Case Study
Kingsthorpe Bowling Club
Introduction
Kingsthorpe Bowling Club has been around for many years. The club has both indoor and outdoor rinks that provide a great space for members to exercise and enjoy the sport of bowling. Despite the importance of having a well-designed and user-friendly website, the club’s previous website fell short in many ways. The website was created using a free platform called Wix without much consideration for the needs of site visitors. Unfortunately, the person who made the website is no longer part of the club and the website is not updated often. With a staggering 74 pages, numerous pages contained very little information, making it difficult for members to find what they were looking for. The menus were long and confusing, further frustrating visitors who wanted to access relevant information quickly. Furthermore, the website lacked important features such as a consistent design, readable font size, organization, and mobile optimization. As a result, visitors frequently left the site dissatisfied and underwhelmed, leaving a poor impression of the club.
Engagement
In previous collaboration, I have had the pleasure of working with one of the esteemed members on various other projects. Given our well-established professional relationship, he considered it to be the most logical and obvious decision to include me in the preliminary discussions for this project. As the club is run entirely by a management team composed of the members, it was critical to provide them with all of the relevant information necessary for them to make informed decisions regarding potential expenditures of the club’s financial resources. In response, I developed and submitted a comprehensive six-page Website Review document detailing the current website’s flaws and providing suggestions on how to address them moving forward. The report was incredibly detailed, providing sufficient information to convince the management team that the club website needed an overhaul, and they agreed to proceed with the redevelopment project.
Process
The club created a small project team from its members and over three months I worked closely with them to produce the new website.
My suggestions for new club branding were readily agreed and they now have new logos and stationery for a consistent “Brand” that matches the website. My preferred approach with this sort of project, where a number of parties have to agree with the site creation, is to produce a “development site” on my hosting that greatly speeds up the development process.
Instead of creating pages that have to be reviewed in meetings making the process, potentially, protracted. The developments can be reviewed independently by the “interested parties” and I have found that clients find it easier to say what they don’t like about any element rather than being able to describe what it is they actually want.
There was then the non-inconsiderable task of taking all the information from the existing site and transferring it to the development site and creating a clear site structure. Grouping information into a logical structure so that the information for members and visitors could be found easily.
Having a development site meant that the project team could review and comment on what they found invaluable and resulting in everyone feeling that they were part of the decision-making processes.
The final agreement was that the site and domain should be transferred to a new hosting platform that provides much faster servers.

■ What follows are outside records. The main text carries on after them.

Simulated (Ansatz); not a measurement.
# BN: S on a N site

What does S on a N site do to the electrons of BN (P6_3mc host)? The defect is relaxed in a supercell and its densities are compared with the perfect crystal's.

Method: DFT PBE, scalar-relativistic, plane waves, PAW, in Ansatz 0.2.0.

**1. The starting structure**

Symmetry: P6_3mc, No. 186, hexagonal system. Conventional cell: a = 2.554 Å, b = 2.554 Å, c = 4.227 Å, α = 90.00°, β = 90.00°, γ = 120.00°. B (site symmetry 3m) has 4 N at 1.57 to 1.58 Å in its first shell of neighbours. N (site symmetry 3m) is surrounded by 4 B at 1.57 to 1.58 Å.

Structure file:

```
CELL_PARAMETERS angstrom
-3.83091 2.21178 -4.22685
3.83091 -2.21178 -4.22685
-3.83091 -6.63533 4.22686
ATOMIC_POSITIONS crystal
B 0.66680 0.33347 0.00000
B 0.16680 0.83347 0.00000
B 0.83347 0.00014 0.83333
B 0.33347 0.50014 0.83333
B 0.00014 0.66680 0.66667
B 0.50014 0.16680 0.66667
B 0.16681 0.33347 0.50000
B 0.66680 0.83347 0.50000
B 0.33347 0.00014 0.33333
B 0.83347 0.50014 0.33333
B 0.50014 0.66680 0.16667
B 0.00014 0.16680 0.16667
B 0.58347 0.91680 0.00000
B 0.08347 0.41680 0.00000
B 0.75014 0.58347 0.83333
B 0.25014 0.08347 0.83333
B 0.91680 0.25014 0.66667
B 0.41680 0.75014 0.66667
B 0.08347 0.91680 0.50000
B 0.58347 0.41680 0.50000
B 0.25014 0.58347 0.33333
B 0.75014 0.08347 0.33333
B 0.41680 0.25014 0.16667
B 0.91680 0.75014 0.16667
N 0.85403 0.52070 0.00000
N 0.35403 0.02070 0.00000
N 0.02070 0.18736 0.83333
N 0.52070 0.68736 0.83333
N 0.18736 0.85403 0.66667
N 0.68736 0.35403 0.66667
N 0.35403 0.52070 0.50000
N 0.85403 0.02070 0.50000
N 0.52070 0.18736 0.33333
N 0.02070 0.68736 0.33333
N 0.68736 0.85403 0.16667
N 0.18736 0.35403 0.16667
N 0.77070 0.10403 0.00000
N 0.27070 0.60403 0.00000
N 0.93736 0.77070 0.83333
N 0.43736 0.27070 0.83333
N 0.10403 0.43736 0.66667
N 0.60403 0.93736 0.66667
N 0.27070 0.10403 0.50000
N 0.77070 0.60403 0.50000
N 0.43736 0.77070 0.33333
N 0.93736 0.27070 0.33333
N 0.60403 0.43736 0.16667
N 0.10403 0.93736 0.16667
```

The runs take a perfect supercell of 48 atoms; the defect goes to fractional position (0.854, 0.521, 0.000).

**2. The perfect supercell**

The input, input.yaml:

Once the hosting account was created the development site was migrated to the new hosting platform and the domain was rerouted meaning that there was no loss of service to the client.
Since the site has gone live the members’ usage of it has greatly increased with requests for more pages and items to be added including some tournament management that in future years will be added to a proprietary game management package specifically designed for bowls club needs with links from the club site.